I was brought to the US when I was 7. I was unable to apply under the Dream Act because of my age (32 years old). I have a BA in Business from a Cal State University, no criminal record, and pay taxes. I have lived in the US since the age of 7 and don't know or visited my place of birth since I left 25 years ago. My mother will become a US Citizen this year. My stepfather is a US citizen but I was never legally adopted by him. However, he was my guardian since I was 9. Can he submit the petition, or do I need to wait for my mother to become a US Citizen or do I even qualify? Thank you for your help.
My entry was without inspection.
Your first step is for your mother and/or father by adopton to file an Alien Relative Petition. You should begin this process now so that when the 601A comes out March you will be prepared - you will need an approved alien relative petition before you file the I-601A.
If your mother files the Alien Relative Petition for you as an LPR, the filing status can be changed by notifying the USCIS that she has become a USC. Filing now and then changing the status of the petitioner will speed things up.
There are details needed to determine the best process for your particular case. I suggest hiring an experienced immigration attorney to assist you. The attorney will request the specific details from you.
Here is a most recent update on the 601A:
Secretary of Homeland Security Janet Napolitano today announced the posting of a final rule in the Federal Register that reduces the time U.S. citizens are separated from their immediate relatives (spouse, children and parents), who are in the process of obtaining visas to become lawful permanent residents of the United States under certain circumstances. The final rule establishes a process that allows certain individuals to apply for a provisional unlawful presence waiver before they depart the United States to attend immigrant visa interviews in their countries of origin. The process will be effective on March 4, 2013.

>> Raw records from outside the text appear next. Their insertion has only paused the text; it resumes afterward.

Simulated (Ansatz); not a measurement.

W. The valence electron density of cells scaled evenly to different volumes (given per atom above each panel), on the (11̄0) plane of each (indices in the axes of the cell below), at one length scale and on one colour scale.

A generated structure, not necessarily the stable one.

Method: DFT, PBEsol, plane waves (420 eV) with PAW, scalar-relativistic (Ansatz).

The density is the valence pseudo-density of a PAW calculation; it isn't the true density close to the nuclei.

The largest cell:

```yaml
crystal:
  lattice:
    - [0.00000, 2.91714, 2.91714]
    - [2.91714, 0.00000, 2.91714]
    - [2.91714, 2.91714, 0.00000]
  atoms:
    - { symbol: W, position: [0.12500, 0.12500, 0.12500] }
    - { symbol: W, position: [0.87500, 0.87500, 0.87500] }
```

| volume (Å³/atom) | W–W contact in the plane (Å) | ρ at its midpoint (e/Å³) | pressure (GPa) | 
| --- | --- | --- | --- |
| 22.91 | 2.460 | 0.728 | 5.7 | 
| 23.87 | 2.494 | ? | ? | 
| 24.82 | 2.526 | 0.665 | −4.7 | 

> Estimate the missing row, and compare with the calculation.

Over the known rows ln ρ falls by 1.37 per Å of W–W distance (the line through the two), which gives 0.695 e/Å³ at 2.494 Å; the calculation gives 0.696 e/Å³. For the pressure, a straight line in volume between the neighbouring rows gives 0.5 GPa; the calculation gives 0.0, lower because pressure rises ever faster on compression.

“This final rule facilitates the legal immigration process and reduces the amount of time that U.S. citizens are separated from their immediate relatives who are in the process of obtaining an immigrant visa,” said Secretary Napolitano.
“The law is designed to avoid extreme hardship to U.S. citizens, which is precisely what this rule achieves,” USCIS Director Mayorkas said. “The change will have a significant impact on American families by greatly reducing the time family members are separated from those they rely upon.”
Under current law, immediate relatives of U.S. citizens who are not eligible to adjust status in the United States to become lawful permanent residents must leave the U.S. and obtain an immigrant visa abroad. Individuals who have accrued more than six months of unlawful presence while in the United States must obtain a waiver to overcome the unlawful presence inadmissibility bar before they can return to the United States after departing to obtain an immigrant visa. Under the existing waiver process, which remains available to those who do not qualify for the new process, immediate relatives cannot file a waiver application until after they have appeared for an immigrant visa interview abroad and the Department of State has determined that they are inadmissible.
In order to obtain a provisional unlawful presence waiver, the applicant must be an immediate relative of a U.S. citizen, inadmissible only on account of unlawful presence, and demonstrate the denial of the waiver would result in extreme hardship to his or her U.S. citizen spouse or parent. USCIS will publish a new form, Form I-601A, Application for a Provisional Unlawful Presence Waiver, for individuals to use when applying for a provisional unlawful presence waiver under the new process.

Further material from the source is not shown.